The point of decision. In retail, it used to be the moment, on the retail floor, when the customer made their final commitment to buy, or to move on. It was at an aisle header, at a display, in the dressing room, at the check out counter. Often with an associate. Just as often without.
During the past decade, the point of decision migrated from the retail floor to create a diaspora-like pattern of decision points. E-tailing produced nothing short of a seismic shift in b-to-c theory, strategy, reality. That story has been well documented … perhaps a thousand times. Retailers saw their web sites as a new point of decision equal to their centuries old, newly coined ‘bricks and mortar’ stores.
When consumers ‘returned’ to bricks and mortar, their expectations changed. They required more accurate information, in real time. They wanted to know what their options were. They had questions about how much customization was available to them. They demanded alternative payment terms and delivery options. Consumers learned a lot on the web. And they came into stores armed, and for the wrong retailer, dangerous. For retailers prepared for this, these informed consumers became better customers.
Prepared retailers shared a number of common attributes – if not a thousand different tactics. One of the most powerful, common attributes, was the deft deployment of self-service solutions. These new internet age consumers – armed with so much real-time, accurate information were conditioned to help themselves. Especially after frustrating experiences with over-matched associates. The right kiosk implementation represented the bridge between consumers online and in-store experiences.
And then, faster, cheaper network connections. And wireless. And the point of decision splintered into billions of intersections of space and time and location. At home on the phone. On PCs at home or at work. Cell phones in the car. PDAs on the street. The point of decision was wherever the consumer was.
Retailers were learning this … some early, others late. Most with a fair amount of pain. And then … the recession. And every single retailer, except Wal-Mart, bled. Some profusely. Others to death.
Consumers went into hiding. And when they returned – as they return – there are fewer. They have less disposable cash. Less credit. And yet, they still have extremely high expectations. They have even more access to information. They have more options. They have more leverage.
The best retailers see this. They see the technical, financial and cultural changesthat have arrived them at a place where they no longer have leverage at the point of decision. Retailers do not want to regain point of decision leverage. They need to. It is not a matter of margin. It is a matter of survival. And as b-to-c relations sort themselves out in this post-recession era, the smartest retailers are looking at strategies that synthesize the best elements of their traditional and information age operations. Some early success strategies involve the deployment of a wider range of next generation retail automation solutions. Think: self service solutions, interactive displays and digital signage or item-level inventory tracking solutions. The objectives of these investments are many-fold – cost reduction, customer experience enhancement, revenue generation.

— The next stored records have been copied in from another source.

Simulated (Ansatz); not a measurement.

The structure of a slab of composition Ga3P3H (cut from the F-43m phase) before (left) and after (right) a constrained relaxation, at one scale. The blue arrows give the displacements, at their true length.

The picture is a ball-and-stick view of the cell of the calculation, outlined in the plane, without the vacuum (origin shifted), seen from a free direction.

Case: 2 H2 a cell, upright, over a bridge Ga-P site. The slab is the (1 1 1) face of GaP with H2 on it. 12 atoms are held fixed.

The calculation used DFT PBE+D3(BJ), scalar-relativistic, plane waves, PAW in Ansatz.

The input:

However, retailers managing the most successful implementations are realizing that, perhaps the most powerful ROI lever is how these technologies are enabling the redeployment of a better trained, albeit smaller, cadre of customer-facing associates. With fewer associate rolls, powerful ROI is accruing to retailers who deploy solutions aimed at freeing associates from non-customer-facing tasks such asinventory management, receiving, replenishment, supplier management. The freed time is invested in support, merchandising, selling … the entire customer experience.
The goal is to re-establish more leverage at the point(s) of decision on the retail floor, and perhaps, with exceptional execution, deliver an unforgettable in-store experience that can exert influence on all the ever-expanding point(s)-of-decision diaspora. Retailers may never be able to exert as much control over the point-of-decision as they did 30 years ago -- even 10 years ago. But with the right technical investments, and sharper retraining and reapplication of their associates, they might have a chance to enhance their influence in the ever-broadening definition of the point-of-decision.